For external uses like XML dumps integrating the
compression
strategy into LZMA would however be very attractive. This would also
benefit other users of LZMA compression like HBase.
For dumps or other uses, 7za -mx=3 / xz -3 is your best bet.
That has a 4 MB buffer, compression ratios within 15-25% of
current 7zip (or histzip), and goes at 30MB/s on my box,
which is still 8x faster than the status quo (going by a 1GB
benchmark).
Trying to get quick-and-dirty long-range matching into LZMA isn't
feasible for me personally and there may be inherent technical
difficulties. Still, I left a note on the 7-Zip boards as folks
suggested; feel free to add anything there:
https://sourceforge.net/p/sevenzip/discussion/45797/thread/73ed3ad7/
Thanks for the reply,
Randall
On Tue, Jan 21, 2014 at 2:19 PM, Randall Farmer <randall(a)wawd.com> wrote:
For external
uses like XML dumps integrating the compression
strategy into LZMA would however be very attractive. This would also
benefit other users of LZMA compression like HBase.

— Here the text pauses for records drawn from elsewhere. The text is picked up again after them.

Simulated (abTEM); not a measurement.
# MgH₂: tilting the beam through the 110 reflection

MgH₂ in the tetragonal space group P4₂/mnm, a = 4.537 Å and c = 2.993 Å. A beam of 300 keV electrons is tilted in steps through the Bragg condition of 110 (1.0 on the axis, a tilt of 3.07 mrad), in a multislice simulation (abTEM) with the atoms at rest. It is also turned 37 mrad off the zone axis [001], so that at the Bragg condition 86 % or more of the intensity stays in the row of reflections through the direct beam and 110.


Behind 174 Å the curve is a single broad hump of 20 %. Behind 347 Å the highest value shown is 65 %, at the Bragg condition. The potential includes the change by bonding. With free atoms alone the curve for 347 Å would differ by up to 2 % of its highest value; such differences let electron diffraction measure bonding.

For dumps or other uses, 7za -mx=3 / xz -3 is your best bet.
That has a 4 MB buffer, compression ratios within 15-25% of
current 7zip (or histzip), and goes at 30MB/s on my box,
which is still 8x faster than the status quo (going by a 1GB
benchmark).
Re: trying to get long-range matching into LZMA, first, I
couldn't confidently hack on liblzma. Second, Igor might
not want to do anything as niche-specific as this (but who
knows!). Third, even with a faster matching strategy, the
LZMA *format* seems to require some intricate stuff (range
coding) that be a blocker to getting the ideal speeds
(honestly not sure).
In any case, I left a note on the 7-Zip boards as folks have
suggested:
https://sourceforge.net/p/sevenzip/discussion/45797/thread/73ed3ad7/
Thanks for the reply,
Randall